Date: 22-Jun-2015 - 24-Jun-2015
Location: Düsseldorf, Germany
Contact Person: Christian Wurm
Meeting Email: < click here to access email >
Web Site: http://fsmnlp2015.phil.hhu.de

Linguistic Field(s): Computational Linguistics

Call Deadline: 20-Mar-2015

Meeting Description:

Finite-State Methods and Natural Language Processing - FSMNLP 2015
12th International Conference

Heinrich-Heine-University Düsseldorf, Germany
June 22-24, 2015

The international conference series Finite-State Methods and Natural Language Processing (FSMNLP) is the premier forum of the ACL Special Interest Group on Finite-State Methods (SIGFSM). It serves researchers and practitioners working on natural language processing (NLP) applications or language resources, theoretical and implementational aspects, or their combinations that have obvious relevance or an explicit relation to finite-state methods.

2nd Call for Papers:

http://fsmnlp2015.phil.hhu.de

Introduction:

The international conference series Finite-State Methods and Natural Language Processing (FSMNLP) is the premier forum of the ACL Special Interest Group on Finite-State Methods (SIGFSM). It serves researchers and practitioners working on:

- Natural language processing (NLP) applications or language resources,
- Theoretical and implementational aspects, or their combinations
- That have obvious relevance or an explicit relation to finite-state methods.

Topics:

The conference invites papers related to themes including but not limited to:

- NLP applications and linguistic aspects of finite-state methods
- Finite-state models of natural language and linguistic theories
- Practices for building morphological models for the world’s languages using finite-state technology
- Machine learning of finite-state models of natural language
- Finite-state manipulation software and tools with relevance to NLP
- Practical implementations of linguistic descriptions with finite-state technology, including grammars, machine learning tools, language-specific challenges to finite-state NLP
- Mathematical results with relevance to finite state machines and description languages
- Applications of finite-state-based NLP in fields such as comparative linguistics, field linguistics, applied linguistics and language teaching.
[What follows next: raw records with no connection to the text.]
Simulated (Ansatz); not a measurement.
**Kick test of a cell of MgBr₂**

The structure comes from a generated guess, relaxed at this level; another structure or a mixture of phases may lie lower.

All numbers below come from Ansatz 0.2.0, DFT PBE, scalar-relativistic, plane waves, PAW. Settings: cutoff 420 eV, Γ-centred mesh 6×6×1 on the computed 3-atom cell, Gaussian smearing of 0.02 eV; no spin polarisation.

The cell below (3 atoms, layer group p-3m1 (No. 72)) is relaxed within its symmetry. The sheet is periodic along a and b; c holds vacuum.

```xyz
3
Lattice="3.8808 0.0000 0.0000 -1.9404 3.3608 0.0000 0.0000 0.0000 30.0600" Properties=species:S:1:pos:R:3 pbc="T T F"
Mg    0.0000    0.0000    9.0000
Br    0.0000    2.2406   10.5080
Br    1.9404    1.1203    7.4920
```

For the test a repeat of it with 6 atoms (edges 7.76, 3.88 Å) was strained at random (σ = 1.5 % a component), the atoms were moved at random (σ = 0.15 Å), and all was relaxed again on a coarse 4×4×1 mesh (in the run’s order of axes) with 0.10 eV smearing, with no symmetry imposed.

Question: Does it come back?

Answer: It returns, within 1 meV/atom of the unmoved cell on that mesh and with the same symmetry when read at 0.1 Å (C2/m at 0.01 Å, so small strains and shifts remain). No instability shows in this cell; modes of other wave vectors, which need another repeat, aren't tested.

We would like to introduce the FSMNLP 2015 Special Theme:

Finite-State Methods in New Domains of NLP

- The special theme does not restrict the scope of papers. We would like to encourage a variety of submissions relating to any dimension of finite-state NLP.
- We encourage papers which apply finite-state methods to domains which are beyond the traditional focus of FSMNLP, such as syntactic analysis, machine translation, phonetic realization, semantics, text processing…
- Finite-state methods have revolutionized computational morphology by establishing a unified methodology; is there potential for a similar revolution in other subfields of NLP?

Important Dates:

March 20, 2015: Paper submission deadline
April 30, 2015: Notification
May 14, 2015: Camera-ready version

Deadlines are midnight Pacific Standard Time (UTC−8).

Submissions:

Papers should present original, unpublished research and implementation results. Simultaneous submission to other venues with published proceedings is prohibited. FSMNLP accepts two kinds of submissions:

- Long papers (8 pages including references) reporting completed, significant research,
- Short papers (4 pages including references) reporting ongoing work and partial results, implementations, grammars, practical tools, interactive software demos, etc.

Short papers are expected to be presented as system demos in demo sessions, posters and/or short presentations, while long papers are presented in longer presentations.